The streets of London were awash with a rainbow of colour as thousands of people gathered for the annual Pride parade - just a day after the US Supreme Court's ruling on gay marriage across America.
With the sun shining bright, revellers dressed up for the occasion - with some in dramatic costumes - and even a dog was pictured sporting a multi-coloured tutu.
The United States flag joined Ireland and Mozambique's at the front of the march, recognising recent gay rights progress in all three countries.
Central London was lively as more than 250 groups took part in the three-and-a-half-hour parade which ended at Whitehall.
There was additional security in the wake of yesterday's terror attacks in France, Tunisia and Kuwait, with t he Met's Deputy Assistant Commissioner Helen Ball saying they would lay on extra security "to help protect and reassure the public".
Ruth Hunt, chief executive of Stonewall, said Pride is "a wonderful event that celebrates LGBT equality and how far we've come", adding: "However, we must not lose sight of how much is left to do.
"The number of reported LGBT hate crimes is on the rise across the UK, our Government must address trans law reform, LGBT people are still being bullied in school and isolated at work, and overseas many Prides either take place under armed guard or not at all.
"In fact, it's illegal to be gay in 75 countries and punishable by death in ten."
Yesterday's Supreme Court ruling which gives same-sex couples the right to marry anywhere in all 50 states across America, was welcomed by British Olympic diver Tom Daley.
The 21-year-old athlete, who came out two years ago by posting a video online explaining that he was in a relationship with director and producer Dustin Lance Black, said the American ruling is "a massive step".
"I think the rest of the world will look at that, and try and make that the same for all their countries too," he told Pink News, adding that he thinks the whole of the UK will have "full equality" in the next decade.
Currently gay marriage is legal across Great Britain but not in Northern Ireland.
At the London parade, campaigner Peter Tatchell held a sign which said: "Northern Ireland! End the same-sex marriage ban. Equal Marriage."
Speaking at the Attitude Pride Awards, Robin Windsor, former professional dancer on Strictly Come Dancing, said: "It's unbelievable that it happened the day before Pride, and it's put everybody in such a great mood and high spirits, ready for such an amazing weekend."
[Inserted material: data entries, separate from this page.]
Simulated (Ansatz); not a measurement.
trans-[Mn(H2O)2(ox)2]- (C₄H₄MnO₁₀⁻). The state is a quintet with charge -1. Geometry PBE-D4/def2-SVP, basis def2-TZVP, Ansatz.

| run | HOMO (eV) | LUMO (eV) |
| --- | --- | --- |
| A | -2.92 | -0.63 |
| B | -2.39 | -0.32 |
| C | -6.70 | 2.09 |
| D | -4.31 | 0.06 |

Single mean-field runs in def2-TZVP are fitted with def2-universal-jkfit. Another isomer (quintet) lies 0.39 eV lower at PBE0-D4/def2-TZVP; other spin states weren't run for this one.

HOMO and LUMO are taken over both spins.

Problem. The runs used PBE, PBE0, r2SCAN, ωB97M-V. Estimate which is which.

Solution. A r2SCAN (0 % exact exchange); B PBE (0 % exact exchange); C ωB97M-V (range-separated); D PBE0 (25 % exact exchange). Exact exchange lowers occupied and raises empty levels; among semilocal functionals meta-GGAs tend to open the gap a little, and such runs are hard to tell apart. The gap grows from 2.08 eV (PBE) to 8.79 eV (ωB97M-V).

Ukip were banned from the parade amid concerns for the safety of those taking part.
Organisers of the event said earlier this month that they had to "wrestle with a difficult issue" when deciding whether or not to allow a group from the right-wing political party to enter the parade.
But they said the decision was made to reject Ukip's application "in order to protect participants and ensure the event passes off safely and in the right spirit".